Pork scratchings, styled after The Day of the Triffids with the textural crunch of windscreen glass, are special
The first drink-after-work-on-a-Friday saw us turned away from our near empty local at 5pm (we hadn’t booked) then sat in another pub’s car park struggling to make their ordering app work (we failed) before standing on a grassy common outside a third drinking from paper cups hoping it wouldn’t rain. We agreed this Friday-after-work thing needed a little work.
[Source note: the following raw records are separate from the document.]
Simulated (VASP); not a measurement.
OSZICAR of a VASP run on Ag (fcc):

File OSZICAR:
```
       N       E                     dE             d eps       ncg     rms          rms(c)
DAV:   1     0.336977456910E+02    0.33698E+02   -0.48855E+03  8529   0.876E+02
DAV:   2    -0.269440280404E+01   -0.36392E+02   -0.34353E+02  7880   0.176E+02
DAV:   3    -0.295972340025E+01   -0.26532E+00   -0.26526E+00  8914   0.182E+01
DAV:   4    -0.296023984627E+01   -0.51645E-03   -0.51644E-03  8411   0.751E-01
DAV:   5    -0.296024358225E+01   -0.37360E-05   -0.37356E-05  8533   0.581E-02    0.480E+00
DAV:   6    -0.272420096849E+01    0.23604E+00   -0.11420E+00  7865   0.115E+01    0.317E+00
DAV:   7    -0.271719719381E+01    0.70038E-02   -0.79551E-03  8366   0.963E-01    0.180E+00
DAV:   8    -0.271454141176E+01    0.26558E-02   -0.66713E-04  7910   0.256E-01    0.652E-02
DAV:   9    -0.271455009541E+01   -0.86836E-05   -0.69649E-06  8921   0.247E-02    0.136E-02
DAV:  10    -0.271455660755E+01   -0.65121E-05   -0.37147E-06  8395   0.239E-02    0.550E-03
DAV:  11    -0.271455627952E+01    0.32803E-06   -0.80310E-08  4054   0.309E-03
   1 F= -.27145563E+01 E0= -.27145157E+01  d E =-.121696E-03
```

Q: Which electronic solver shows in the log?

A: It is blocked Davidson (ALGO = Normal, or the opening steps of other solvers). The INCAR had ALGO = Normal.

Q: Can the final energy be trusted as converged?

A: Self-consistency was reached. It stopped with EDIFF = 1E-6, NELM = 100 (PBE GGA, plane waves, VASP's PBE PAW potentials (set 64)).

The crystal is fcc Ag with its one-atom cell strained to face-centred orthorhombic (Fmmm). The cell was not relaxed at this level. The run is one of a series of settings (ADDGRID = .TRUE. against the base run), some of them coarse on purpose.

And so arriving in Leith – Edinburgh’s dockside Shoreditch – we secured a table at The Kitchin, the eponymous Michelin starred eatery of Tom, the TV chef, which has for nearly fifteen years delivered top notch scran to the discerning. You can use “scran” quite safely here, without fear of ending up in Pseud’s Corner, as Mr Kitchin’s mini Edinburgh empire includes a pub called The Scran & Scallie whose menu is liberally strewn with the vernacular, allegedly inspired by history, Rabbie Burns and Auld Scots, but sounding more straightforward, like Glaswegian. Yes, there are people who say things like “Sit Ye Doon Yer Welcome” and list vegetables as “nae fish nae meat“, it’s just they tend not to frequent expensive gastropubs in salubrious Edinburgh neighbourhoods like Stockbridge. If you’re born in one city and brought up in the other, like me, it grates just a smidge. But no matter, the food’s good and the pork scratchings, styled after The Day of the Triffids with the textural crunch of windscreen glass, are special.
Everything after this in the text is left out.